I can’t provide concrete examples without doing an extensive code review of piecash, for which I have neither the time nor the inclination. Some obvious trouble spots include cross-commodity transactions, especially involving lots or trading accounts.

Have you tested with bad data to see if piecash rejects it? Did you thoroughly analyze the ways that bad data could be created and ensure that you have test cases proving that piecash rejects all of them?

> >
> > Has this stance on the manipulation outside GnuCash of a GnuCash document evolved since it was written ? Would this still be supported after the C++ rewrite ?
>
> It isn’t supported now. It never has, and it is unlikely that it ever will be, even if we are able, after several development cycles, to actually migrate to a 3N database schema. There is too much logic that is encoded in the program and which cannot be portably encoded in a SQL database, to make that feasible.
>
>
> For piecash, there is no need for a 3N db schema and there is no need to write any logic in SQL !
> It is through SQLAlchemy that we can handle/encapsulate the extra bit of logic (which is, as far as I am in the development of piecash and given piecash scope, rather limited). Nothing is done in SQL itself.

I have trouble believing that an ORM will generate a correct implementation with a non-normal schema.

>
>  >
> > All the rest is handled automatically thanks to the SQLAlchemy layer (link between objects, cascade delete, locking and transactions, generation of GUID key, …).
>
> Won’t work. SQLAlchemy can’t automatically generate a correct class from the schema nor can it derive a correct table description from the C headers.
>
>
> The table schema is exactly the only piece of code that needs to be written (piecash is in fact just that, table schemas with some metadata).
> I do not hope/expect/think to generate this code automatically from C headers (as SWIG does).

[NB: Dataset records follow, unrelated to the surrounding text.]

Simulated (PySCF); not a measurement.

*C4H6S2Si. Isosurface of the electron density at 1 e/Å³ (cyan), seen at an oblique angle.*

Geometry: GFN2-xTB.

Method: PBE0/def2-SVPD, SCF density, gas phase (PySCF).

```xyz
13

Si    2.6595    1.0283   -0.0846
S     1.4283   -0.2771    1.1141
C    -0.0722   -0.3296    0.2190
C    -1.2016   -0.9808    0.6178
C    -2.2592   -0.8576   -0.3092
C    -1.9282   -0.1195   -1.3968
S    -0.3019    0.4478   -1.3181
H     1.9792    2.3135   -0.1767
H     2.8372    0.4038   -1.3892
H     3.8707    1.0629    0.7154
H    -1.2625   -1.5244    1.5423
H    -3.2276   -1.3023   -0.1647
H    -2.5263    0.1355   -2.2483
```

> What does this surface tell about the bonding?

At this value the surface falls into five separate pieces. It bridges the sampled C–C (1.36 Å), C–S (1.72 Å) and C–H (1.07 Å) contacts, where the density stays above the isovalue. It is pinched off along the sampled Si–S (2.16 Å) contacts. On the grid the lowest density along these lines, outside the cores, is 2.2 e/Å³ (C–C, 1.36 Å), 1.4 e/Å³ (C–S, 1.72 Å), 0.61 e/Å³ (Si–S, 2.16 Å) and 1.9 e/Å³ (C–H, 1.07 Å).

You’re not being consistent. Are you using SQLAlchemy as an ORM or simply as a SQL abstraction layer? You said above that nothing is done in SQL, and earlier that you are doing consistency checks, but here you’re saying that all you’ve written is a table-schema, which would imply that you’re relying on the database to do all of the work.

>  
> You’ll get closer working with the XML schema. There’s a reasonably up-to-date version in src/doc/xml/gnucash-v2.rnc.
>
>
> As written here above, XML is not easy to work with (at least for me) and does not save me of anything you said before (corruption, etc).

Sounds like a learning opportunity.

>  
> >
> > So, I admit, the main effort in this project consisted in writing for each entity (book, account, etc) the equivalent here above code as well as the relationships between entities. The later is done with a syntax like
> >
> >    class Split(DeclarativeBaseGuid):
> >        [...]
> >        account = relation('Account', backref=backref('splits', cascade='all, delete-orphan'))
> >
> >
> >> It’s also very dangerous to attempt to select what parts of GnuCash’s internal functions to reimplement. To take your example of balances, it’s an integral part of GnuCash’s internal checks to compute and compare balances. Leaving that out greatly increases the risk of introducing corrupt data.
> > I may have not be totally clear in my previous email but I do not indeed see any common sense in implementing the Balance calculations in PieCash. These results are part of the GnuCash application logic and are not saved in the GnuCash XML/SQL files. They are neither part of the object model itself but transient calculations.
>
> You’re confusing the object model with the persistence model. They’re rather different.
>
>
> I understand "object model" as the entities+relations+fields model and its concrete implementation, the "persistence model" as the table schema. Is it also what you are referring to ? If so, could you elaborate shortly on your comment ? I can't succeed in making the link between my comment and yours.
>
> and thank you again for your time !
>

The object model is the class hierarchy, with its member variables and functions, expressed in C and Scheme. In a proper database-based application there would be a close mapping between the two, but GnuCash isn’t yet one of those. In a proper OO design, everything that directly affects an object’s state would be encapsulated in the cmember functions of the object’s class. GnuCash isn’t one of those either: State-changing code is spread throughout the program.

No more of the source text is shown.